---
layout: post
title: Arithmetic Overflows
date: 2017-03-20
author: Ranjit Jhala
published: true
comments: true
tags: basic
demo: overflow.hs
---


Computers are great at crunching numbers.
However, if programmers aren't careful, their
machines can end up biting off more than
they can chew: simple arithmetic operations
over very large (or very tiny) inputs can
*overflow* leading to bizarre crashes
or vulnerabilities. For example,
[Joshua Bloch's classic post][bloch]
argues that nearly all binary searches
are broken due to integer overflows.
Lets see how we can teach LiquidHaskell
to spot such overflows.

<!-- more -->

<div class="hidden">
\begin{code}
module Bounded where

import           Control.Exception (assert)
import           Prelude hiding (Num (..))
import qualified Prelude

plusStrict :: Int -> Int -> Int
plusLazy   :: Int -> Int -> Int
mono       :: Int -> Bool
\end{code}
</div>

1. The Problem
--------------


LiquidHaskell, like some programmers, likes to make believe
that `Int` represents the set of integers. For example, you
might define a function `plus` as:

\begin{code}
{-@ plus :: x:Int -> y:Int -> {v:Int | v == x + y} @-}
plus :: Int -> Int -> Int
plus x y = x Prelude.+ y
\end{code}

The output type of the function states that the returned value
is equal to the \emph{logical} result of adding the two inputs.

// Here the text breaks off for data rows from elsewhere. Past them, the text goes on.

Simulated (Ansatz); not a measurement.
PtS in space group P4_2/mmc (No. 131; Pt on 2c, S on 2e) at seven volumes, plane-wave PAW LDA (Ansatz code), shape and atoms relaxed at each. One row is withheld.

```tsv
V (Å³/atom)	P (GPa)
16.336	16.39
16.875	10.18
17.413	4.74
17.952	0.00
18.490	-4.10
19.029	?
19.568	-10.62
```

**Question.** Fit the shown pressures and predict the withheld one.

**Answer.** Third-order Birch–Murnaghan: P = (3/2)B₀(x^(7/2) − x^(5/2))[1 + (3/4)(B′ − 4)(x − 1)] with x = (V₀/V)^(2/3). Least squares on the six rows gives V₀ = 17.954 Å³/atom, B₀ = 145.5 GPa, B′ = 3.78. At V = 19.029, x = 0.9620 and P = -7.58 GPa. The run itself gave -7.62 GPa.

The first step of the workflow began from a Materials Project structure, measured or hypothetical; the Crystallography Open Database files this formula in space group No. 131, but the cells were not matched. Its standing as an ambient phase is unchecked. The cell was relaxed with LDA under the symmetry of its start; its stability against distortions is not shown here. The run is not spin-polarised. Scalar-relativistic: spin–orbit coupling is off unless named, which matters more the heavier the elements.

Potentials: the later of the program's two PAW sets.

The above signature lets us "prove" facts like addition by one
yields a bigger number:

\begin{code}
{-@ monoPlus :: Int -> {v:Bool | v <=> true } @-}
monoPlus :: Int -> Bool
monoPlus x = x < plus x 1
\end{code}

Unfortunately, the signature for plus and hence, the above
"fact" are both lies.

LH _checks_ `plus` as the same signature is _assumed_
for the primitive `Int` addition operator `Prelude.+`.
LH has to assume _some_ signature for this "foreign"
machine operation, and by default, LH assumes that
machine addition behaves like logical addition.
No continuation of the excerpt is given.